IRC channel logs

<Pellescours>And what is weird it’s that with ncpus=4 it builds

<youpi>Pellescours: rather than pmap_enter, rather disassemble a way smaller function, such as pmap_reference

<Pellescours>gnumach pmap_reference good: https://pastebin.com/q5YftLgP

<Pellescours>gnumach pmap_reference bad: https://pastebin.com/iLk1ceM7

<youpi>I'd need the content of the spl1 function

<youpi>I guess it overwrites a callee-saved register

<youpi>thus completely perturbating pmap_reference, or any spl* caller

<Pellescours>in good and/or bad?

<youpi>in both

<youpi>good just happens to be lucky not to store anything precious in e.g. ebx

<Pellescours>I have difficulties to get that values, it’s too early to have printf, debugger, i’m not able to activate it at this point and gdb don’t stop at my breakpoint :/

<youpi>what values?

<Pellescours>the spl

<youpi>I don't understand what you are aiming

<youpi>I'm saying that the spl.S code is bogus, it needs to be fixed into using only caller-saved registers

<Pellescours>wow sorry

<Pellescours>they are identical: https://pastebin.com/BLQQiAuC

<youpi>and what I meant above is that they are bogus

<youpi>they modify ebx, which is a callee-saved register

<Pellescours>the shr instruction, right?

<youpi>rdi, rsi, rdx, rcx, r8, r9

<youpi>(actually e* variants, and not r8 / r9)

<youpi>the movl, already

<youpi>it writes to ebx which is callee-saved

<Pellescours>so damo22 your problem, is your changes with spl functions, don’t use ebx, or you’ll need to restore it at the end

<youpi>better just use edi, esi, edx, ecx, eax

<Pellescours>in my local code I just replace ebx by ecx

<Pellescours>This problem fixed, the code hang at vm_page_seg_balance_page and I think it’s when locking queues or the double_lock (the 1sts instuctions of the method)
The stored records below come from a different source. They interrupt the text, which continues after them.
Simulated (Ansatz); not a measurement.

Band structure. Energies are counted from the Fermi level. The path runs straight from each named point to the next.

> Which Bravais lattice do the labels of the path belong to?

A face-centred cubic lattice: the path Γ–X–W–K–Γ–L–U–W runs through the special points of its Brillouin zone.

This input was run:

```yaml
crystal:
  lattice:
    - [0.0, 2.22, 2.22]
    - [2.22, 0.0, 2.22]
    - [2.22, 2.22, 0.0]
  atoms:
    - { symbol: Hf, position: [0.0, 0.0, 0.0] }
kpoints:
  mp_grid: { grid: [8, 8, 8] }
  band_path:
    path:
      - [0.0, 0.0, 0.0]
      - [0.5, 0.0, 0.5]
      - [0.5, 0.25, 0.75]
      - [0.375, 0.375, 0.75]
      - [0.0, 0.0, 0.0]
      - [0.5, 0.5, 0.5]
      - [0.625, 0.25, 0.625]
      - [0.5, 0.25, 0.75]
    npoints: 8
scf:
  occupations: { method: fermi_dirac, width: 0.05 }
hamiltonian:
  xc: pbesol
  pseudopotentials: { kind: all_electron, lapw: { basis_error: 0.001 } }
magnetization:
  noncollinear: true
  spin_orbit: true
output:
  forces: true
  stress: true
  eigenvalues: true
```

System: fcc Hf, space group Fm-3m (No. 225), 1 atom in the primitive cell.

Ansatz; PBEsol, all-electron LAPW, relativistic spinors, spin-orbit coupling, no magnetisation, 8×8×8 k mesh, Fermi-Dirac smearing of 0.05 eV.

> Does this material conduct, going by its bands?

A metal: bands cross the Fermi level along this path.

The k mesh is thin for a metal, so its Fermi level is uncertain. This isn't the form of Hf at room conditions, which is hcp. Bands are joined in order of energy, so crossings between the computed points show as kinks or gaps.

<Pellescours>actually now I have a panic. My local fix is wrong.

<Pellescours>time for me to sleep, good night

<damo22>you cant use ecx in spl.S it says it will break the interrupt code

<damo22>...

<damo22>#11 0xc100e0bd in Panic (file=0xc1076cf6 "../i386/i386/trap.c", line=226,

<damo22> fun=0xc106e710 <__FUNCTION__.1> "kernel_trap", s=0xc1072cc4 "kernel thread accessed user space!\n")

<damo22> at ../kern/debug.c:161

<damo22>#12 0xc1036a28 in kernel_trap (regs=0xc10a0e64 <solid_intstack+3684>) at ../i386/i386/trap.c:226

<damo22>#13 0xc100a90d in trap_from_kernel () at ../i386/i386/locore.S:563

<damo22>#14 0xc10a0e64 in solid_intstack ()

<damo22>#15 0xc10a0e64 in solid_intstack ()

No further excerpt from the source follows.